A California judge just handed ICANN another upset in the interminable legal battle waged against it by unsuccessful .africa applicant DotConnectAfrica.
Gary Klausner yesterday admitted he made a mistake when he earlier slapped ICANN with a preliminary injunction preventing .africa being delegated to DCA rival ZA Central Registry, but said his error did not have a huge bearing on that decision.
More remarkably, he’s now suggesting that ICANN may have been wrong to make DCA undergo the same Geographic Names Review as every other new gTLD applicant.
Both DCA and ZACR applied for .africa and had to go through the same evaluation processes, one of which was the Geographic Names Review.
Both had to show that they had support from 60% of the governments in Africa, and no more than one governmental objection.
ZACR had that support — though there’s legitimate dispute over whether its paperwork was all in order — while DCA did not. DCA also had over a dozen objections from African governments.
ZACR passed its geographic review, but DCA’s application was tossed out based on Governmental Advisory Committee advice before the review could be completed.
DCA took ICANN to an Independent Review Process panel, which ruled that ICANN had failed to live up to its bylaws and that DCA’s application should be returned to the evaluation process.
ICANN returned DCA’s application to the process at the point it had left it — before the geographic review was complete.
DCA then failed the review, because it has no support.
But when he granted the injunction against ICANN back in April, Klausner thought that DCA had actually passed the geographic review on the first pass. Not even DCA had claimed that; it was just a brain fart on his behalf.
He’s now admitted the mistake, but says the April ruling was not dependent on that misunderstanding.
The Court finds that the error in its factual finding was not determinative to its ultimate conclusion that there are serious questions going toward Plaintiff’s likelihood of success on the merits.

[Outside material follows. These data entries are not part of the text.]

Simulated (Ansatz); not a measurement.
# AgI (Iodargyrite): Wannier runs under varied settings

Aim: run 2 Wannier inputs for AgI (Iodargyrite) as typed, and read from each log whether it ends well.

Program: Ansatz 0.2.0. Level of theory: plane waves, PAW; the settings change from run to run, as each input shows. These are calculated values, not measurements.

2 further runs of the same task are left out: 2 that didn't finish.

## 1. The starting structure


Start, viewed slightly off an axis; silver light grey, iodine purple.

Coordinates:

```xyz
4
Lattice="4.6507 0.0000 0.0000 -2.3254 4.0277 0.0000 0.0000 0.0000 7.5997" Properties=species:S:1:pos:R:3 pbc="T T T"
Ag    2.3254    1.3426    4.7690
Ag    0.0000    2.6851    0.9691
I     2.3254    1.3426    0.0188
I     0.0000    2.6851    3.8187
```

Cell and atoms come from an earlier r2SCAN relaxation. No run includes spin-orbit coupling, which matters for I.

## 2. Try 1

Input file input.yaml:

Now, he says that there may be some merit in DCA’s claim that it should have been allowed to skip the GNR due to the IRP’s recommendation that ICANN “permit DCA Trust’s application to proceed through the remainder of the new gTLD application process.”
Klausner wrote yesterday:
At this stage of litigation, it is reasonable to infer that the IRP Panel found that ICANN’s rejection of Plaintiff’s application at the geographic names evaluation phase was improper, and that the application should proceed to the delegation phase.
The problem with this thinking is that it was not the geographic panel that flunked DCA on the first pass, it was the GAC.
DCA got this document (pdf) from the geographic panel. It just says “Incomplete”.
If DCA succeeds in persuading a jury that it should have skipped the geographic panel, Africa could wind up with a .africa gTLD operator that none of its governments support and in circumvention of ICANN’s rules.
Yesterday’s ruling isn’t a killer blow against ICANN, but it does make me wonder whether Klausner — who is also hearing the much higher-profile Stairway to Heaven case right now — is really paying attention.
Anyway, he’s thrown out the ZACR/ICANN motion to reconsider the injunction, so the case is carrying on as before. Read the ruling here (pdf).